Follow Dr. Katrina Edwards, as she explores the microbial life at the bottom of the Atlantic Ocean
We have made it to the half-way point of the cruise – it is officially “Hump Day”! Candy and cards are being distributed and there is a party planned for this evening in the lounge. Yeah! Somehow it both simultaneously feels like this expedition just started and like I have been here since the beginning of time. The thing about being out at sea, particularly on the Joides Resolution – where all your basic needs are taken care of such as meals and laundry – even down to having your bed made everyday – is that it effectively leaves the entire day from the time you wake up till you go to bed to work non-stop, if you feel so inclined. Most of us try to break up the day – using the exercise room, taking in some football or a movie, coffee breaks at 9am and 3pm. So the hump day celebration and party is similar though at a broader scale – here we break up the entire cruise with these festivities. It is a good time in our cruise for a hump day party as well, because things operationally are pretty slooooowwww. I can’t wait for the party – I’m hoping for dancing. Always entertaining on a moving ship…
During this slow time we are also catching up on a lot of writing for the cruise – reports reports reports! I must say that this is the least desirable part of my job as co-chief scientist – reading and editing all of the reports on every conceivable part of our program as we go along. It is pretty dry stuff for the most part, nothing like my normal “day job” writing that I do on research proposals or scientific papers, both of which I enjoy for the most part.
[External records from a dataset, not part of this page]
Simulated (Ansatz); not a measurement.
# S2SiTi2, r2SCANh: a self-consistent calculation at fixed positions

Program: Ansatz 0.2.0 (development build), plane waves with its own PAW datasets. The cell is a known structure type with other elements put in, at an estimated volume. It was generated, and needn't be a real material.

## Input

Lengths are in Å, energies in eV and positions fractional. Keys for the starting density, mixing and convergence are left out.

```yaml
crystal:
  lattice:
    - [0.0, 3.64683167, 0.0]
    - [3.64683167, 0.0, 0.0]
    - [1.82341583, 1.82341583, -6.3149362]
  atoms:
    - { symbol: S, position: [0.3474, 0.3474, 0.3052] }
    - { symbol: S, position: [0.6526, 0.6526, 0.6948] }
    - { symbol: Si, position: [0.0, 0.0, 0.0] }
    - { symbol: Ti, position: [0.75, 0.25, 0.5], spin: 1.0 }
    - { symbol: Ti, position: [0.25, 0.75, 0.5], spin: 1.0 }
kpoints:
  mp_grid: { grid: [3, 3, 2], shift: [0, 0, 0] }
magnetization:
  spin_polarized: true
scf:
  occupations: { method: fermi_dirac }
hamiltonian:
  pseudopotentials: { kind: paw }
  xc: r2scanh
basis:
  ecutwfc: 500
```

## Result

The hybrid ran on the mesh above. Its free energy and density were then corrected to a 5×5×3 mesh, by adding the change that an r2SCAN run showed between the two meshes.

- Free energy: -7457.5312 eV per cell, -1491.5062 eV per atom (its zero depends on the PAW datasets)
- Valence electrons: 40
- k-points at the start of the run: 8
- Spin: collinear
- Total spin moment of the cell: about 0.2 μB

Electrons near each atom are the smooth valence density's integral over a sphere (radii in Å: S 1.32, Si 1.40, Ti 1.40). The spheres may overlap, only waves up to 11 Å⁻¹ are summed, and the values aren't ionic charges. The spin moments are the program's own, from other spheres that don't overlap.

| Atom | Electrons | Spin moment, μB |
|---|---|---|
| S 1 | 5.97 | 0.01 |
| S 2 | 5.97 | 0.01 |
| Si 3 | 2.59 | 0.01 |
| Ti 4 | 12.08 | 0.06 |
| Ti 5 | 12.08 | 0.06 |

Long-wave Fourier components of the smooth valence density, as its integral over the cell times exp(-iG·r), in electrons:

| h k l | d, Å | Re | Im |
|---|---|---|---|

Operationally we are still laying the casing for our new hole – as I have noted previously we have three sets of casing to lay here which is why it is taking so long. One set at 20” that is “jetted in” to the seafloor (ram-rod style), another at 16” which is cemented at the basalt-sediment interface, and finally one set of 10 ¾” casing that will extend about 100 meters into the upper basalt to stabilize it. After that we will finally be coring. Right now we are working on getting the 16” casing into the hole. The casing got hung up on a ledge in the hole while trying to land it last night and we had to pull out and shorten the casing string. Sigh, there goes some of our banked “ahead of schedule” hours. As noted before also, this will be a deep hole as well – down to about 500 meters of basement, or ~550 meters sub-seafloor (we only have about 50 meters of sediment here). Most holes into basement that are drilled by the ocean drilling program for scientific research are not drilled this far – there are only a handful in existence throughout the worlds ocean. And it is technologically challenging and time consuming – reasons why is it is not done more often. This is the reason for us being super cautious about hole stability and all that casing – to make sure we have the best odds possible for achieving our goals.
Now it is time for my daily hour at the gym – working out while looking forward with anticipation towards the party tonite!